A relative of mine, who was a US Army Ranger in Iraq, tells similar stories to the one recounted in the video above. He has said that the aid missions that he trained for in the US – in which the Army had prepared soldiers to help people – turned into killing missions once on the ground and that a soldier’s performance was evaluated by the number of kills per mission. Fifteen members of his squadron were killed in two different truck explosions during his time in Iraq.
In 2005 and 2006 when sectarianism broke out heavily in Iraq, Robert Fisk of The Independent of London reported on accounts of Iraqis who had worked for the American administration in Iraq and were given cell phones and told to deliver trucks to various neighbourhoods and then to phone in after delivered. Some of these drivers, according to Fisk, said that their cell phones didn’t work while inside the truck so they got out and walked to another area to get better reception. After connecting to their contact, they would tell the Americans that the truck was delivered, at which point the truck would explode. Presumably, the American contact believed the driver would have still been inside the vehicle.
Before the US invaded Iraq, there was a lot of talk in the media about the possibility of civil war breaking out between Sunni and Shia. Although, reporters who had covered Iraq for decades and historians were quick to point out that Iraq had never had a civil war. There were even reports that statistically, in the Middle East, Iraqis had the highest percentage of intermarriage between Shia and Sunni concluding that civil war would be far from people’s minds.
Recently, I decided to write about Iraqi refugees in Ireland. I wanted to focus more upon their lives here and what types of struggles they were going through than the environment they were coming from but learned quite a lot after talking to them and other refugees who had come in the 1970s, 80s and 90s. I, like many other Americans, opposed this war since before it started. It was quite obvious to a great many of us how bogus the Weapons of Mass Destruction thing was. But after meeting Iraqis and discussing the state of their nation, I began to think differently. The majority of Iraqis I have met welcomed the invasion of their country as Saddam Hussein really was a tyrant. The majority of Iraqis I’ve met hoped that Iraq would be turned into a South Korea or a Germany, where the US maintained its occupation but growth and new freedoms flourished.
One of the refugees whom I befriended, Mohammad (for safety issues I have not used his real name), was one of these. In discussions with Mohammad, who paid $15,000 to a smuggler to get him out of Iraq, he would often correct me when I would call the US presence in Iraq an “invasion” and say that it was, in fact, perceived of as a “liberation”. It was dumbfounding to me to see that a man who had a good job (he was a doctor), a family life (he is married, has two daughters and a son), is peace-loving and was so negatively affected by the US occupation (his father was murdered in front of their home) would so readily become an apologist for it. And he is not unlike many others.

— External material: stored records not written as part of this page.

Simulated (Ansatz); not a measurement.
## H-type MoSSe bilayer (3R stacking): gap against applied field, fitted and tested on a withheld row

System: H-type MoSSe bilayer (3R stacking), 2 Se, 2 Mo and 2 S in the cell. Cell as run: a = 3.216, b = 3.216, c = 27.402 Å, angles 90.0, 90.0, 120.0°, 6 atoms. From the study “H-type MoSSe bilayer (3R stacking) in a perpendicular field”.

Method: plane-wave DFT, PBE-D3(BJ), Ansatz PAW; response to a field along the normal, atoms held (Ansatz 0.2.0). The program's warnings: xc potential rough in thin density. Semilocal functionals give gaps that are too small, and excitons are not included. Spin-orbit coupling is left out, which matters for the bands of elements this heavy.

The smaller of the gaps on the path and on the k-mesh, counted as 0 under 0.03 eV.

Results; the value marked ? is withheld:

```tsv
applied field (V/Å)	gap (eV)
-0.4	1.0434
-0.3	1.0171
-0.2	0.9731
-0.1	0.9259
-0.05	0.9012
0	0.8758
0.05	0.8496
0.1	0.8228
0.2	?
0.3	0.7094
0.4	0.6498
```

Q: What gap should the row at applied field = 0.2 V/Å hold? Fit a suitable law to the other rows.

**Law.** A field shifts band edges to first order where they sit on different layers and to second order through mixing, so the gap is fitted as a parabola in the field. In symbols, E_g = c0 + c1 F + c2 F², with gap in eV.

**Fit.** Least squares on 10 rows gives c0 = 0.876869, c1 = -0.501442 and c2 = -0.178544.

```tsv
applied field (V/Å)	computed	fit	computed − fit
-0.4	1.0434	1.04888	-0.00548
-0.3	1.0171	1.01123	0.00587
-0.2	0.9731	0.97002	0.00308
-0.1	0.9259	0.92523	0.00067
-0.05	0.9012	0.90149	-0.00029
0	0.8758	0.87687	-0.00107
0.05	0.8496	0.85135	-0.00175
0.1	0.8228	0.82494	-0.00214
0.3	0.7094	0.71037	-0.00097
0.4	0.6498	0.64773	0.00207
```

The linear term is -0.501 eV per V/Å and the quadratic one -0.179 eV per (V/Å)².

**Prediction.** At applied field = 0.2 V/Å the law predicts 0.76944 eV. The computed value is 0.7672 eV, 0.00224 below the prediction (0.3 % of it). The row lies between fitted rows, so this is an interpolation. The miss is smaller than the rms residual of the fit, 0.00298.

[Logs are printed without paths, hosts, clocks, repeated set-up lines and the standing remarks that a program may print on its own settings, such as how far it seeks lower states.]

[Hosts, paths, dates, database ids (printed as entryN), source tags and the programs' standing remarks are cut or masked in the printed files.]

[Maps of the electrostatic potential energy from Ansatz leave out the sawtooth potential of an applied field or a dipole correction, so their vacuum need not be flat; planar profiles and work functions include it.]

Although, when I quoted Fisk’s reports about the American regime’s attempts to set people up by getting a Sunni to put a car bomb in a Shia neighbourhood and vice-versa, he replied that this is exactly what the majority of Iraqis believe is happening. Iraqis are loathe to believe that their own people would attack one another. He said that rumours of the Americans making the initial attacks to get the civil war started are rife throughout Iraq. And with the history of American intervention in foreign countries, like El Salvador, how can we rule this possibility out?
And herein lays the problem. What is the US really doing over there? In early 2003, before the invasion, Thomas Friedman of The New York Times said, “Trust me, there is a part of every young Arab today that recoils at the idea of a U.S. invasion of Iraq, because of its colonial overtones. But there is a part of many young Arabs today that prays the U.S. will not only oust Saddam but all other Arab leaders as well… It is not unreasonable to believe that if the U.S. removed Saddam and helped Iraqis build not an overnight democracy but a more accountable, progressive and democratizing regime, it would have a positive, transforming effect on the entire Arab world – a region desperately in need of a progressive model that works.”
The Iraqi Prime Minister, Nouri al-Maliki, recently proposed that a schedule be created for the withdrawal of American troops. But both the American government and Iraqis I have spoken with say that the US cannot pull out of Iraq because the consequences of a withdrawal would be devastating. Although, listening to Iraqis’ suspicions of what the Americans are really doing, my relative’s account of killing missions and Jon Michael Turner’s story above, one cannot help but ask: Are we doing more harm than good?
What do you think? What were the real motives of the US invasion and what are they now? Are Turner’s account and my relative’s experiences actions of individuals or a military under command to incite violence and split a nation? Is civil war being used as a means to keep Iraq under US control? And what are the chances of Iraq becoming a fully integrated, non-violent, member of the international community?